Monday, October 8, 2012

The Two Headed Adam and Christian Theology

At the core of Christian theology is the fall of Adam at Paradise.  There are two principle interpretations of this 'event' - the Orthodox understanding in the East and the Catholic tradition in the West.  The Eastern interpretation is rooted in the writings of Irenaeus.  Irenaeus argued that Adam was not perfect in the beginning.  God established Adam as imperfect, intending him to grow into divine life before he was deflected by sin disrupting God's purposes.  The Roman tradition seems to be rooted in the mystical asceticism of Alexandria.  Here Adam was perfect in the beginning but after the fall his 'sin' was passed on to his descendants.  This understanding is rejected by the Orthodox tradition which acknowledges the tendency to sin derives to a great degree on the fallen condition of the world in general.  

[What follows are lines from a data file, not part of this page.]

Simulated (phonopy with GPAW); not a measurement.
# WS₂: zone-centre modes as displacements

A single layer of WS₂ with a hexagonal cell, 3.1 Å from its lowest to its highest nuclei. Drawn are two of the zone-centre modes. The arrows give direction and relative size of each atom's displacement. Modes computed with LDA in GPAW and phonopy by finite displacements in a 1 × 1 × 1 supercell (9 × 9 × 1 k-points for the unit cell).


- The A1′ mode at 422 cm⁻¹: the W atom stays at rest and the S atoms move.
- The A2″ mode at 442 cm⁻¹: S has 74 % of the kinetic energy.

What I am trying to do is to connect the shared Jewish/Empedoclean notion (from Aristophanes's speech in the Symposium) of a two headed primal man with the early Christian interest in salvation from divinely inspired intimacy.  I can't help but see that the 'solution' presented by tradition (heterosexual) marriage was seen as an 'inferior creation' developed in imitation of the true union of angels.  To this end the angelic union resembles the symbol of the two-headed Adam - "two souls in one body."  I just have to find the reference that effectively spells out the original understanding of Secret Mark.